There are several other important aspects of using colors effectively, such as how to ensure accessibility, particularly for people with color vision deficiencies. We will learn more about the these considerations when we go in depth into color theory, including specifics around which colors are safe to use together. In that chapter we will also learn how to represent ordered categories with different color choices than unordered categories, e.g. as with the case of the income groups here.

Shape

Shape is less a effective grouping strategy on its own, but it can be combined with color to provide an additional visual cue. Let’s take a look at a classic example: the infamous traffic light.
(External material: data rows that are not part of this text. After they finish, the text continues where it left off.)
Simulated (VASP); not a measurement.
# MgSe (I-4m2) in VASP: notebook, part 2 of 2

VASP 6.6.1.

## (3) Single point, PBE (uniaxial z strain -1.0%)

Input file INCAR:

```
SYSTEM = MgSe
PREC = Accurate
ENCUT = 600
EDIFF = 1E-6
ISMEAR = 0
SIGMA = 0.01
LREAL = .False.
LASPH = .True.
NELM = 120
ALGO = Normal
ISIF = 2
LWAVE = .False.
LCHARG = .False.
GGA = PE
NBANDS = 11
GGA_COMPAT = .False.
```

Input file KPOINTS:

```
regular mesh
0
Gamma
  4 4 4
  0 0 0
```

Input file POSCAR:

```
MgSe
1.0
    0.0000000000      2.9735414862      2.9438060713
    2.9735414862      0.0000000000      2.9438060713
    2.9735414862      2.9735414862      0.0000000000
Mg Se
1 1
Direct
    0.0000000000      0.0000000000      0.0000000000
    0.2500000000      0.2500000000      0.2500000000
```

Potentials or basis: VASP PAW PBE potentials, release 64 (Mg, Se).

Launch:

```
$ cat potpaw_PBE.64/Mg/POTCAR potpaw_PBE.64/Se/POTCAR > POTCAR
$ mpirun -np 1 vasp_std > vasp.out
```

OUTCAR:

Do you think that traffic lights are well designed? At first glance, they break a major rule of accessibility, using the worst possible color combination for people with red/green color vision deficiency. Thankfully, in many countries, traffic lights are encoded using both position (vertically along the “y-axis”), color, and shape.

Grouping by three encoding channels reinforces the visual contrast and has probably prevented many accidents. Even in traffic light signals for cars that often lack the shape encoding, the vertical positioning of the different signals is effective enough so that the lack of a shape encoding is not a major hazard.

Shape up

Some regions around the world has noticed that car traffic lights would be even safer if including shape as well, such as in this example from Nova Scotia in Eastern Canada

The syntax for encoding a shape aesthetic, is similar to that for color:

alt.Chart(income_df).mark_point().encode(
    x='percentage_heavy_drinkers',
    y='life_expectancy_at_65',
    color='income_group',
    shape='income_group'
)

Setting filled=True fills all the points with a solid color, making the shapes easier to distinguish:

alt.Chart(income_df).mark_point(filled=True).encode(
    x='percentage_heavy_drinkers',
    y='life_expectancy_at_65',
    color='income_group',
    shape='income_group'
)
ggplot(income_df) +
    aes(
        x=percentage_heavy_drinkers, 
        y=life_expectancy_at_65, 
        color=income_group,
        shape=income_group
    ) + 
    geom_point()

While this combined approach makes grouping clearer, there are some pitfalls. For instance, line icons limit the total area that can be colored, reducing the impact of color. It is better to use solid shapes when combining shape and color. Additionally, smaller shapes are difficult to distinguish, so when plotting a dense scatterplot of small marks, try restricting the number of unique shapes to three or fewer, or consider avoiding using shape altogether.

It is rarely effective to encode a different data variable in the color and shape channels. This tends to lead to too much visual information and it is difficult to distinguish the many different combinations visually.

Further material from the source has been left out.